What do animals and hard surface flooring in strata schemes have in common?
Well, to start they can be divisive. In a strata law context by-laws regulating both subjects have been challenged in the NSW Civil & Administrative Tribunal (“NCAT’) as being in breach of section 139(1) of the Strata Schemes Management Act 2015.
Section 139(1) states:
“A by-law must not be harsh, unconscionable or oppressive”
If a by-law is found to be in breach of s139(1) it may be invalidated upon application by the NCAT.
Both of the by-laws regulating animals and installation of hard surface flooring contained an absolute prohibition.

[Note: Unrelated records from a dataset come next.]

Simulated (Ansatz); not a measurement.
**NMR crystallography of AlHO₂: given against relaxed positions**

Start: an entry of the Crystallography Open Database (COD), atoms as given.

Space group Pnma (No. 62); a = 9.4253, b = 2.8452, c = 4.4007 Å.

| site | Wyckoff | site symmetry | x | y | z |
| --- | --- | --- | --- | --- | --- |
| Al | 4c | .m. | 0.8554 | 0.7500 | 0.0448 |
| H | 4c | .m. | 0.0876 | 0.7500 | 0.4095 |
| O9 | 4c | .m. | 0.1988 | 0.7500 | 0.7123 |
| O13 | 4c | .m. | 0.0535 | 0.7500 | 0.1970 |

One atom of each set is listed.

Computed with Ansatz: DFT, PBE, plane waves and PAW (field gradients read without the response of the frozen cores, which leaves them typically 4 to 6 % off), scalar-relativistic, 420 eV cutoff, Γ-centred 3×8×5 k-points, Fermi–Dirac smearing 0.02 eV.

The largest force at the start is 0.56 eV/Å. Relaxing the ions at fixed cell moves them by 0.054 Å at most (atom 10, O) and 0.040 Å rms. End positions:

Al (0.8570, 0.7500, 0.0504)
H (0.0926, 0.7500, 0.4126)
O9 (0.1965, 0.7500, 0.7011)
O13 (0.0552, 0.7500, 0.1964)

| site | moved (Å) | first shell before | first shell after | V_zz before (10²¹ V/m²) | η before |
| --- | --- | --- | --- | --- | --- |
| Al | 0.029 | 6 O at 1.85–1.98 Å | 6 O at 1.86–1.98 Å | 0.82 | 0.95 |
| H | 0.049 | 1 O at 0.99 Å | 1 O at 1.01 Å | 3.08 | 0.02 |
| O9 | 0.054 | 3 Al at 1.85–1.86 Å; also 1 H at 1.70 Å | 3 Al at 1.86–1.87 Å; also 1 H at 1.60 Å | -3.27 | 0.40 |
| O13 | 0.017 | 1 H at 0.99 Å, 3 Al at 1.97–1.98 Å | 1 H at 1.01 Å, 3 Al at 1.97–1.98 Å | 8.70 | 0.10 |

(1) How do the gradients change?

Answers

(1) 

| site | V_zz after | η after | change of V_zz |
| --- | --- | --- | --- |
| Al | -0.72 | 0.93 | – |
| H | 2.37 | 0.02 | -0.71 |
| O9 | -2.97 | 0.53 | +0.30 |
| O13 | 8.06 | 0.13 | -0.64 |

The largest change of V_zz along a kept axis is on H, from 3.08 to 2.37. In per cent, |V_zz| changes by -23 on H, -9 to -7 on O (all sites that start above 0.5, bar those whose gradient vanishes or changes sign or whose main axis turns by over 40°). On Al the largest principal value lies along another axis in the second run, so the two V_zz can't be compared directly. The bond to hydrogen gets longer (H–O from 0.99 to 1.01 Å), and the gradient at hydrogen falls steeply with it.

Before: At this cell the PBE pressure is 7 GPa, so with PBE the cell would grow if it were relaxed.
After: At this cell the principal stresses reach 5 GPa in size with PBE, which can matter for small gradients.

Interestingly, in February 2018 when finding the animals by-law to be harsh, unconscionable or oppressive & ultimately invalid the NCAT noted:
- A blanket prohibition against the keeping of animals within strata schemes is unnecessary.
- Due regard had to be given to contemporary standards which supported the keeping of animals in Strata schemes.
- Keeping an animal in a lot may also be ‘a part of a lot owner’s basic right of habitation’.
- Although the by-law on its face would have prohibited the keeping of an assistance animals this by itself did not make the by-law invalid as section 139(5) regarding assurance animals meant to the extent that it purported to do so it would have no force or effect.
The NCAT also states that a blanket prohibiting was a ‘blunt instrument’ and provided no means a a person’s special circumstances to be considered.
In August 2018 the NCAT considered the hard surface flooring by-law. Again the by-Law was found to be invalid. In this instance it was found to be invalid for two reasons.
First, it was held that a by-law outright prohibiting the installation of hard surface flooring was inconsistent with section 110 of the Act. Section 110 provides a process for the application to conduct and the approval for ‘minor renovations’ which include installing such flooring. For a reminder please see my blog on minor renovations and section 110. As the by-law was inconsistent with s110 it was of no force or effect.
Secondly, the by-law was found to be harsh, unconscionable and oppressive as it attempted to prohibit installing hard surface flooring in circumstances where the Act has provided a process for it.
What do these two cases mean?
A by-law containing an outright prohibition is likely to be held to be harsh, unconscionable and oppressive and may be invalidated by the NCAT.
Contemporary community standards need to be considered as does whether the by-law attempts to regulate behavior regulates in the Act itself.